Pass-Through Expenses

Pass-through expenses refer to costs associated with third party vendors on client engagements. Rather than paying for these expenses directly, clients pay the agency, who then pays the vendor. In this way, these expenses are related to income that is “passing-through” the agency, but ultimately is not intended for the agency. 

Common examples include stock photography licenses, advertising spend, event space rentals, printing costs, whitelabel partners and in some cases subcontractors. While agencies handle the transaction, the client is ultimately responsible for covering these costs.

Pass-through expenses are typically separated from the agency’s service fees and are treated as reimbursable line items in invoices.

Many agencies will apply a markup to these pass-through expenses. In those cases, that additional markup would be retained as Agency Gross Income (AGI) and seen as part of their service fees. 

Why it matters for agencies

Tracking and managing pass-through expenses accurately is essential for financial clarity, client trust, and internal reporting. Mismanaging them can result in lost revenue, confused financial data, or strained client relationships.

Here’s why pass-through expenses matter:

  • Clarifies Agency Gross Income (AGI) Having clarity on how much income is actually passing through the firm allows firms to calculate their true Agency Gross Income (AGI).
  • Improves budgeting: Setting internal budgets relative to Agency Gross Income (after subtracting pass-through expenses) leads to more balanced spending.
  • Improved visibility into margins: By calculating AGI, firms can get a better lens into their margins and profitability, as well as how efficiently they’re earning revenue with their internal resources.
  • Simplifies reporting: Cleanly separates Agency Gross Income from pass-through expenses.
  • Supports audit readiness: Clear records help resolve any billing disputes.

How to manage

Pass-through expenses require strong documentation, communication, and process discipline. Agencies should have clear policies in place to avoid confusion or risk.
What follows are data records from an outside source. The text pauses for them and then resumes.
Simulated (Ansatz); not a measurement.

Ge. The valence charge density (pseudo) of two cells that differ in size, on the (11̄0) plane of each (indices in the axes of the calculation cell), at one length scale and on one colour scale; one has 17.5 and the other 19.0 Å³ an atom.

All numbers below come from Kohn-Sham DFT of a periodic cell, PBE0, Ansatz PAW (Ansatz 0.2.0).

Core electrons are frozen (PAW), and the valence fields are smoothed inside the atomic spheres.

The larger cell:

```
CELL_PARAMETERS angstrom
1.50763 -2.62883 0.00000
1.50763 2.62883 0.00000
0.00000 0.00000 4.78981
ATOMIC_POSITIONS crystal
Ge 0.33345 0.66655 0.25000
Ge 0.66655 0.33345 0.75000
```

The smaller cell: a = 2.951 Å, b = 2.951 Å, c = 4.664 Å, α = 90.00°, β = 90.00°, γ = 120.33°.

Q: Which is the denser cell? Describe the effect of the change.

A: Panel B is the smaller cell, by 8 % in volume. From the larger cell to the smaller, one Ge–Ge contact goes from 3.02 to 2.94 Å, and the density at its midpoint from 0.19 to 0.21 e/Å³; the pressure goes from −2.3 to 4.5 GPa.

Here are some ways to optimize:

  1. Track pass-through costs separately: Use a distinct chart of accounts or project line items.
  2. Use purchase orders or estimates: Establish spending limits or pre-approval processes.
  3. Clarify in contracts: Define what constitutes a pass-through expense and how it will be billed.
  4. Regularly reconcile vendor receipts: Match actual costs with invoiced amounts.

By managing pass-through expenses carefully, agencies maintain financial transparency and protect both their margins and their client relationships.